25th October 2017
Australia’s company taxes are some of the highest in the world. As of October 2017, Australia has the fifth highest company tax of the 35 countries in the OECD. And if the current company tax rate is not reduced in the near future, Australia will likely have the third highest rate.
When it comes to domestic shareholders, cutting company tax rates may prove little benefit due to Australia’s imputation tax credit system. However, a failure to reduce these tax rates could have an effect on foreign investment in the country, as many investors compare company tax rates when they choose where to invest.
In 1986, Australia’s company tax rate was 49 percent. While that number fell to 30 percent by July 1, 2000, there has been little to no change since then. Today the majority of businesses are still taxed at 30 percent. And there is a growing fear that if company taxes are not reduced, Australia will become a less than ideal country for investment.
Treasurer Scott Morrison summed up this concern in a recent interview, “Unless we can convince the Labor Party, and the Parliament, to pass the tax cuts that we currently have in the Parliament, which we introduced back in 2016, then the Labor Party will leave Australian businesses stranded on a tax island—uncompetitive with the United States, with the United Kingdom, with Singapore.”
To put Australia’s company tax rate in perspective, it must be compared to those of other countries. Singapore’s company tax is currently 17 percent and the United Kingdom is 19 percent. While the USA currently has a 35 percent company tax rate, President Trump and his present administration are intending to reduce it to 20 percent.

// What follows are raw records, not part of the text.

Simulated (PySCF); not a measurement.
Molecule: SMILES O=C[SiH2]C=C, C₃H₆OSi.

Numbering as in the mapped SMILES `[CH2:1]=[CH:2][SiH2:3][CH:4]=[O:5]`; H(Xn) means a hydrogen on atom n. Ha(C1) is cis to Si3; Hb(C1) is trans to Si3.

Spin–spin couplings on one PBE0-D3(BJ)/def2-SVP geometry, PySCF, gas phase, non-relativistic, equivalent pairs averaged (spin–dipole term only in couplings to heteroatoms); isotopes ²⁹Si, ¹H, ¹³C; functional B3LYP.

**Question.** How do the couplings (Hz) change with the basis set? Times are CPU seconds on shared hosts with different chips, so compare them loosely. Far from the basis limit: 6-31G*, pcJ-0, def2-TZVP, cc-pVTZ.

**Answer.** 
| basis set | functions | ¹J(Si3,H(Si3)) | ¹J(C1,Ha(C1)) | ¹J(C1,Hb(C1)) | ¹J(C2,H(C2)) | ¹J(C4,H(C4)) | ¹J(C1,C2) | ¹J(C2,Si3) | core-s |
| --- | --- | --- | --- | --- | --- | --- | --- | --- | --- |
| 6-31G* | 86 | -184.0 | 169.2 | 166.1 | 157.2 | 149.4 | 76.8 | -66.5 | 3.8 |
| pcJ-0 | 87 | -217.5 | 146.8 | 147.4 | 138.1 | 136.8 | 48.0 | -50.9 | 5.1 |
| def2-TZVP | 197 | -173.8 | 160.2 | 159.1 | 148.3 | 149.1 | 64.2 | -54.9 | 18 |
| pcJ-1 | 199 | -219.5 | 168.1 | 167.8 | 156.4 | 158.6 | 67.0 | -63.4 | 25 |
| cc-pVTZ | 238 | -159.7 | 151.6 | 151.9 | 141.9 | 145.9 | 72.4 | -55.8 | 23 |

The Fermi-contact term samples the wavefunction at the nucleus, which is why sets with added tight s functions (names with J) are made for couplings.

Would a reduction in company tax make Australia more competitive for investment? It is questionable. The current proposal intends to reduce the tax rate to 25 percent. As it would likely take more than ten years for these cuts to be phased in, Australia would still have higher rates than the UK, Singapore and many other countries in the OECD. If Australia becomes a less ideal place for foreign companies to invest, then what are the consequences?
According to Morrison, it could have a direct effect on job creation. “The world is moving to lower taxes on corporate investment all around the world. And if you get out of step with that, the money will go elsewhere and so will the jobs.”
In other words, Morrison seems to believe a failure to reduce company taxes now could cause a higher unemployment rate in the future and potentially hurt the economy.